Work Ethics and Etiquette – Leaving Your Job Through the Front Door

About a year ago, my friend (and former co-worker)Steve was having issues with a manager. He is -or used to be- prone to bursting into flames when he disliked the way he was talked to or when he felt that something was unfair. One August afternoon, he had enough with this supervisor, confronted him (maybe even using some expletives) and walked away from the facility, never to be seen again.

Unless you’ve already gotten another job, leaving your current one in a tempestuous manner surely won’t help you in your quest to find a new job. Employers usually perform reference checks on candidates so If Steve applied for a job in a different company or decided to re-apply to the company where he quit, what do you think HR is going to say when inquired by the recruiter? That moment of “Wookie Rage” may condition your professional future for a long time. Diplomacy is mandatory.
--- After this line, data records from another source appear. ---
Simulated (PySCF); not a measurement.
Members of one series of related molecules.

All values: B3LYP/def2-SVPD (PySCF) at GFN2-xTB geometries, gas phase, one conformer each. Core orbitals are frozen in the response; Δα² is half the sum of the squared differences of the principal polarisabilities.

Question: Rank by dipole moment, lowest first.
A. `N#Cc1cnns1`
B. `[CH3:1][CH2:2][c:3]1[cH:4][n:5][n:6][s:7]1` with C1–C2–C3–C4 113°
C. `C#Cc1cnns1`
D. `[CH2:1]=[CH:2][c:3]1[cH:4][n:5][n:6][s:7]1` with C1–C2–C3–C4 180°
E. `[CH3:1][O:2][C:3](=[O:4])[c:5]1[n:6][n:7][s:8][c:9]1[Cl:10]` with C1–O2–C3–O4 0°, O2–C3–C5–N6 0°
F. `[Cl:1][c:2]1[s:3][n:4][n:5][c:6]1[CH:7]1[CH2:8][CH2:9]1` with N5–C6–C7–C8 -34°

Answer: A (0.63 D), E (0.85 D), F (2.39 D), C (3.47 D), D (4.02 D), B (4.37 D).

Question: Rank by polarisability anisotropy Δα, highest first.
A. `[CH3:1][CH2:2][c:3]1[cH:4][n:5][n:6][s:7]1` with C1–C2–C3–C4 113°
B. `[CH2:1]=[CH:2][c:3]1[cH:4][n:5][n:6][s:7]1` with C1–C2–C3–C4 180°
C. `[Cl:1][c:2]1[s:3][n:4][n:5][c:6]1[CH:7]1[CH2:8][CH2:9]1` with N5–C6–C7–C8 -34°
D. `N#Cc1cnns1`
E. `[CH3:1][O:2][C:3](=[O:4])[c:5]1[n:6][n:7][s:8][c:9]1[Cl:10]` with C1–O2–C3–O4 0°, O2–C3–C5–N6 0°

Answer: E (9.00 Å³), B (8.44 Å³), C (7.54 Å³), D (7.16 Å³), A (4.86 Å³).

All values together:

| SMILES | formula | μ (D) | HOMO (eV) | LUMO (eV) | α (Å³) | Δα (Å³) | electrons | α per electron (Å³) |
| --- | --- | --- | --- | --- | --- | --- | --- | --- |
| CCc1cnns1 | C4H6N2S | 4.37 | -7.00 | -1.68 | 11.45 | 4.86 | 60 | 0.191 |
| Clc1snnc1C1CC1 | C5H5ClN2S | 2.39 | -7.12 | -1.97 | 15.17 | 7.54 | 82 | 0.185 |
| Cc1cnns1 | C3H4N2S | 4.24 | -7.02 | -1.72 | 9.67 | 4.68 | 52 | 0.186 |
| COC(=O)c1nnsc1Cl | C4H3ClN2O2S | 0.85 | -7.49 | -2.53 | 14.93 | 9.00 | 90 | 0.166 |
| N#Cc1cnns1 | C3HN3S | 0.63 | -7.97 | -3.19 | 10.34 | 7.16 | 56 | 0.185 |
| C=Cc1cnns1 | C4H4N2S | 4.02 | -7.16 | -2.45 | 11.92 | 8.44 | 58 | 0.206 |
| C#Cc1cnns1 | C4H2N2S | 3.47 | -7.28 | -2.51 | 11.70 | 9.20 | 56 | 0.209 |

This may be an extreme example of how not to end a job relationship. There are also grays.

Keeping your team on the loop

If you are transferring to another department  make sure your boss and teammates know beforehand about your intentions to leave (same rule applies when migrating to a different organization). Big companies have migrated to online recruiting platforms. Internal applications are now usually handled through the company’s portal or intranet which have automated notification services that inform the person’s direct supervisor when an employee is exploring new opportunities. And let me tell you, I (nor, I think, anyone) appreciates finding out that someone is leaving the team through an automated notification. Sadly, It happens a lot. People will find out you are planning to leave sooner or later. It’d rather be sooner.

Letting your boss  know you are leaving does not mean that he or she will start looking for ways to fire you if you don’t get the job you are now applying for. On the contrary, it will give the company time to find someone to fill your spot and make an orderly transition. In the case you don’t get the job… well, they get to keep you for a bit longer.

What you get from it

Letting those around you know about your plans can bring a wealth of benefits for you. When I left my last job I made sure everyone knew -before I applied for the new one, even knowing that it wasn’t sure I would get it- my intentions and the reasons I was leaving. When I was finally given  confirmation that I was accepted in my new position, I got not one, but 2 farewell parties (with cakes and everything), more than 30 cards (including a Gift Card: thank you Nurse Jan!!!)  and the director of the program offered me her help, give references or advice if I ever run into problems or needed something in my new job. She didn’t have to do it, but she did it anyways. My former direct supervisor? We go sailing together every other week (or when our schedules permit).

The second possibility is that you could be tempted to stay either through a promotion or raise. If you don’t say anything about your departure, this will never happen.

Sneaking behind everyone’s back is bad work ethics, poor teamwork and a way to be remembered in an unfavorable light. This is specially important in today’s hyper-connected world.  Some people fear what his/her boss may say or do if they applied for another job so they choose to keep it under the carpet until the “right moment to say it“. Usually that right moment is often  known as too late. I’m sure there are a myriad of other possible reasons why people don’t notify their superiors or co-workers but I sincerely don’t know them. If you do, I’d love to know.